This book is mainly Friedman's lookback at his life as a UFO investigator (the author is now in his 70s). However I wouldn't recommend it for those new to the subject, and it could really have done with proper editing.
There's a lot of material about Friedman's investigations, media appearances etc. in the fairly distant past (e.g. 1960s and 1970s), which are of limited interest. Also there's too much said about Friedman's (again long-distant) work on various government-funded nuclear propulsion projects; the sole relevance being to demonstrate that (a) Friedman is a scientist, and (b) many UFO sceptics (including scientists) make ill-informed statements about e.g. whether interstellar travel is possible.
The book takes numerous other swipes at UFO sceptics, particularly those who have had conflicts with Friedman; and while it appears he has justification in his criticisms of them, it is written in an arrogant, personal tone which is distracting. As if, this is his last chance to settle a bunch of old scores, so he's going to make the most of it.
There is also rather a lot about the Majestic-12 documents (supposedly about a top secret US government committee dealing with crashed UFOs), which is hard for most readers to follow: much discussion of signatures, military ranks, date formats, typewriter fonts, paper, and other ins-and-outs of documentary evidence of the kind that might be raised by an expert in some abstruse court case. Though the content of the documents would be interesting if more were available, the arguments about their veracity are of little interest to non-specialists.

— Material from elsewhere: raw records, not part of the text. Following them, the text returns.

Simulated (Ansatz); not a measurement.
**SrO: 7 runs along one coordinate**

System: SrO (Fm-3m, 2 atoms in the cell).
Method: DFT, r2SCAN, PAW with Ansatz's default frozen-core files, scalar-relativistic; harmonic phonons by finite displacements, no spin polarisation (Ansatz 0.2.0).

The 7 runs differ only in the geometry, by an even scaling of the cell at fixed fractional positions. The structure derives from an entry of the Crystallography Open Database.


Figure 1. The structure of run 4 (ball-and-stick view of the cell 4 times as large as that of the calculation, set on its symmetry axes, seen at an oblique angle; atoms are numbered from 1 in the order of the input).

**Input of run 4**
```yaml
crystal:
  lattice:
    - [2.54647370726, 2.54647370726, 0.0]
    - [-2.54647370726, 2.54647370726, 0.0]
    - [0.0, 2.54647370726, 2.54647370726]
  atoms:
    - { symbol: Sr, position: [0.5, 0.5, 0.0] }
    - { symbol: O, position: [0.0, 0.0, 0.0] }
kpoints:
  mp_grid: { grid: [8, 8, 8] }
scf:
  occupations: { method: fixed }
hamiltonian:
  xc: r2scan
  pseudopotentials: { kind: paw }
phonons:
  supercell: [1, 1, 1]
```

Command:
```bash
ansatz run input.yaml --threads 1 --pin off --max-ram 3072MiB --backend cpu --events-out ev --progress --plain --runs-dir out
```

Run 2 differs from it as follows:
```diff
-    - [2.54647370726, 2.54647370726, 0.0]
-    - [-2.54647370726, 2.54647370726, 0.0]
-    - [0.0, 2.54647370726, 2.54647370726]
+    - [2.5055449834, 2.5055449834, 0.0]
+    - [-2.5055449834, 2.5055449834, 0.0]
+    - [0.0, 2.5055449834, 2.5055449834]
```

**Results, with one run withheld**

Aside from the above, the fact that this book should have been properly edited by someone becomes clear on pages 79-80, in which (with a strange sense of deja vu) the reader becomes aware that a substantial discussion of Friedman's analysis of Soviet nuclear space propulsion and the crash of the Cosmos 954 satellite had already appeared on pages 47-48. It seems Friedman forgot that he'd already made the same points earlier, albeit in slightly different wording. Though the book does list an editor, clearly no-one read it properly before it went to press.